This paper explores the application of the multiscale finite element method (MsFEM) to address steady-state Stokes-Darcy problems with BJS interface conditions in highly heterogeneous porous media. We assume the existence of multiscale features in the Darcy region and propose an algorithm for the multiscale Stokes-Darcy model. During the offline phase, we employ MsFEM to construct permeability-dependent offline bases for efficient coarse-grid simulation, with this process conducted in parallel to enhance its efficiency. In the online phase, we use the Robin-Robin algorithm to derive the model's solution. Subsequently, we conduct error analysis based on $L^2$ and $H^1$ norms, assuming certain periodic coefficients in the Darcy region. To validate our approach, we present extensive numerical tests on highly heterogeneous media, illustrating the results of the error analysis.

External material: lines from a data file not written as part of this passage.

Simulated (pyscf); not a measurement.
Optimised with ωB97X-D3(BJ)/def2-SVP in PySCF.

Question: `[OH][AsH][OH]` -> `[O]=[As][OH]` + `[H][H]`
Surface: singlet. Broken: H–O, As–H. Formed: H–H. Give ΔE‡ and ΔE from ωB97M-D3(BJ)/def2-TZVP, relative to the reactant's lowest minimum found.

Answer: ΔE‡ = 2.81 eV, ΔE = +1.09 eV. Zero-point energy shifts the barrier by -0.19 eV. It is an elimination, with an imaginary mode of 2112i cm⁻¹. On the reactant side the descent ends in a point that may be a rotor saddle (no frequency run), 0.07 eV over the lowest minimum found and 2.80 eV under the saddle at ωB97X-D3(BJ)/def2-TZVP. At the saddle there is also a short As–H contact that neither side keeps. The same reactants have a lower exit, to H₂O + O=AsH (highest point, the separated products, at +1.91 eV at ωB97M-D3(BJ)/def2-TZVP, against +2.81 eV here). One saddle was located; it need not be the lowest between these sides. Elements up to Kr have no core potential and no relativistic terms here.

翻译：本文探究了多尺度有限元方法（MsFEM）在高度非均质多孔介质中处理具有BJS界面条件的稳态Stokes-Darcy问题的应用。我们假设Darcy区域存在多尺度特征，并提出了针对多尺度Stokes-Darcy模型的算法。在离线阶段，采用MsFEM构建依赖于渗透率的离线基函数，以实现高效的粗网格模拟，且该过程通过并行计算提升效率。在线阶段，利用Robin-Robin算法推导模型解。随后，基于$L^2$和$H^1$范数进行误差分析，假设Darcy区域具有特定周期性系数。为验证所提方法，我们在高度非均质介质上开展了大量数值测试，展示了误差分析结果。